As the story so often goes, college led to an awakening of sorts. A couple of years in, I started to see the environmental problems I’d hoped to tackle in my engineering courses as more than technical. I took a class in political ecology that really helped me come to that realization. As we delved into texts about famines and other social crises linked to the natural world, the professor encouraged us to think more critically about how they came to be. He taught us to ask more about why changing the agricultural and energy systems that power society can be so difficult, even when both the need for transformation and the solutions to affect that change are well understood. I began to see that change doesn’t just happen because of work in a laboratory. It also depends on social and political momentum.

Outside of the classroom, I became engaged in student activism, calling on Washington University in St. Louis to divest from fossil fuels and rely less on dirty energy sources. I joined rallies and protests; I attended activist trainings and learned the basics of campaign strategy; and I even sat down with my university’s chancellor (alongside a few fellow students) to make our pitch for a fossil-free campus. In those moments, I felt the power of being part of a movement and, for the first time, felt like I was contributing to real change. Those first tastes of advocating directly for a cause I was passionate about were exhilarating. I knew I wanted more.

Some of my classmates and I at the St. Louis People’s Climate March in April, 2014.

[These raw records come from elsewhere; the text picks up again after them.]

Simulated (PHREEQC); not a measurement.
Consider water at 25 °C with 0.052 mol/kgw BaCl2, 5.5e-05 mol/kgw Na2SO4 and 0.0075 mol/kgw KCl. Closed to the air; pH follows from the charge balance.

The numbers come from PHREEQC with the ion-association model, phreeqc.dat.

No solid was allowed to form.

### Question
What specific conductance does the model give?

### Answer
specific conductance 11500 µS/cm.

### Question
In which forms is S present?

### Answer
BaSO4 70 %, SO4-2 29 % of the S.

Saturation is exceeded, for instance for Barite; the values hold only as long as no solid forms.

Since then, I’ve been a few different versions of an environmental advocate. I got my start with Green Corps, the field school for environmental organizers, before joining Environment America’s clean energy program. There, I initially helped drive our Go Solar campaign. Currently, I’m leading our 100% Renewable campaign. I’ve loved each of those roles for the same reason: The impact of advocacy work is powerful and motivating. It’s what both got me hooked on campus, and what has kept me coming back for more ever since. Now, it’s also what I tell each candidate I interview for our organization.